Your bonus points link is even dumber than you're suggesting. The first half of the tweet:

I don't want to live in the world of "Camp Of The Saints".

I don't want to live in the world of "Atlas Shrugged".

I don't want to live in the world of "The GULag Archipelago".

I don't want to live in the world of "Nineteen Eighty-Four".

I don't want to live in the "Brave New World".

I want to live in the world of Hyperion, Ringworld, Foundation, and Dune

I don't want bad things! I want good-ish things!

Also I've never read Ringworld or Hyperion but the other two stories span literal millennia and show wildly different societies over that period. Hell, showcasing that development is the entire first set of Foundation stories. Just... You can absolutely tell this sonofabitch doesn't actually read.

[–] Laser@feddit.org 9 points 17 hours ago (1 children)

I don't want to live in the "Brave New World".

Kind of funny because while it is dystopian, it is so in a very... calm, ordered and non-threatening kind of way. While Dune is overall just hell. Nothing good about it. Except if you like being addicted. Then there's plenty

It's also kind of weird to see Atlas Shrugged on the list. Not because it's not dystopian because the only thing it's missing from its libertarian hellscape is realistic consequences in the form of bear attacks. But unlike the others the society isn't expressly said to be awful by the narrative. Or, for Scholtzenizen, by reality.

[–] gerikson@awful.systems 8 points 19 hours ago (1 children)

spoilers for a number of works follow

Hyperion - mankind lives in uneasy competition with semi-hostile AIs. Wars between human factions have already killed billions. The Earth is destroyed by a science experiment dropping a black hole into the core. The farcaster (teleportation) network causes ecological disasters on multiple planets.

Dune - after catastrophic wars between humans and AIs, computers are forbidden. The only way to travel interstellar distances are via the monopoly of the Guild navigators. Society is explicitely feudal. Our hero protagonist disrupts this, establishing a theocracy in a war that kills billions. His successor holds humanity in societal stasis for millenia, to induce the Scattering that will preserve it from similar societies in the future. Of course, billions die during this period.

Foundation - humanity collapses into a new Dark Age. Presumably, trillions die.

Ringworld - I read it long ago but it was so 70s I've basically blotted it out. The wiki summary indicates it's not so bad unless you're stranded on the Ringworld itself.


[–] Architeuthis@awful.systems 7 points 15 hours ago* (last edited 15 hours ago)

(No spoiler tags because it's just background lore for Dune that's very tangential to the main plot)

Dune - after catastrophic wars between humans and AIs, computers are forbidden.

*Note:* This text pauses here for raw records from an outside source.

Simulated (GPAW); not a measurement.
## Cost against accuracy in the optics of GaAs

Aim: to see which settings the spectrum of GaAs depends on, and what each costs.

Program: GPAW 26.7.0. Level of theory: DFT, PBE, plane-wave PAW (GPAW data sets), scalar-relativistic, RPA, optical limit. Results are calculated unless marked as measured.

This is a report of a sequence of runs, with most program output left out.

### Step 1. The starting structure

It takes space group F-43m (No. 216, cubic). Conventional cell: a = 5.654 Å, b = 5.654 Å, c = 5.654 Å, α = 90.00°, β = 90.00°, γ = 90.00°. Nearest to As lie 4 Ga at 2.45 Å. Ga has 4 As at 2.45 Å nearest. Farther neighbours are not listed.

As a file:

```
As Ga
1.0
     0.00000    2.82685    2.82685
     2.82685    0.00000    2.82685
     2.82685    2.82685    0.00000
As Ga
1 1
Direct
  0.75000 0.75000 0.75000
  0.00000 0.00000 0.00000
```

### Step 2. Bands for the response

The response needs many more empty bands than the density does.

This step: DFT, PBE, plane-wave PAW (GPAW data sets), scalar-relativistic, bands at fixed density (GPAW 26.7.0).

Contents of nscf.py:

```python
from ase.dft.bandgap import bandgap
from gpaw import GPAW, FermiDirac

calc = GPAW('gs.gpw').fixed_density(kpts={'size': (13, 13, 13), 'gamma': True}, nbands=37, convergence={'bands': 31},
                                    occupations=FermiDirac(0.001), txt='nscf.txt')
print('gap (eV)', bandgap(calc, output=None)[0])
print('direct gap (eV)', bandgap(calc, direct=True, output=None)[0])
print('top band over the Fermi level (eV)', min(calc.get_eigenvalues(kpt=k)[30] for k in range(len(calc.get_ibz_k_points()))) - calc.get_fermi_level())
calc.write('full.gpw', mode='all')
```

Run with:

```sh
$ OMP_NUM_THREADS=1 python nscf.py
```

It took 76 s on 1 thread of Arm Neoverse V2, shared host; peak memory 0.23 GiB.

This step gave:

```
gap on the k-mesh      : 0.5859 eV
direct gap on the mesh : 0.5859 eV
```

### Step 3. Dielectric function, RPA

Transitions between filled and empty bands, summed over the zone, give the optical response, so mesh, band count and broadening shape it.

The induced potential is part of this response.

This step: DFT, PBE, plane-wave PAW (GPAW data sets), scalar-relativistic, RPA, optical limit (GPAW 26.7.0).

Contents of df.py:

That's a retcon from the incredibly shit Dune-quel books from like 15 years after the original author had died. The first Dune was written well before computers as we know them would come in vogue, and the Butlerian Jihad was meant to be a sweeping cultural revolution against the stranglehold that automated decision-making had achieved over society, fought not against off-brand terminators but the entrenched elites that monopolized access to the setting's equivalent to AI.

The inciting incident semi-canonically (via the Dune Encyclopedia) I think was some sort of robo-nurse casually euthanizing Serena Butler's newborn baby, because of some algorithmic verdict that keeping it alive didn't square with optimal utilitarian calculus.

tl;dr: The Butlerian Jihad originally seemed to be way more about against-the-walling the altmans and the nadellas and undoing the societal damage done by the proliferation of sfba rationalism, than it was about fighting epic battles against AI controlled mechs.

[–] mountainriver@awful.systems 9 points 1 day ago

Asimov being Asimov, the human consequences of the decline and fall of the galactic empire happens mostly of screen.

How exactly Trantor in a couple of hundred years went from a bustling planetary city to a planet where the last survivors scratch out a living from farming the former imperial grounds, is better left unexplored. If you are living in that world you are much more likely to be among the masses were stuff happens that will eventually be noted by Foundation scholars as "population decline", than being a Foundation scholar.

[–] Architeuthis@awful.systems 12 points 1 day ago* (last edited 5 hours ago) (4 children)

It's been ages since I read Hyperion but I think it's one of those settings that start out somewhat utopian but as the story progresses you are meant to realize they are deeply fucked.

Also I had to look up Camp of the Saints, and I think complaining about living there may be a racist dog whistle.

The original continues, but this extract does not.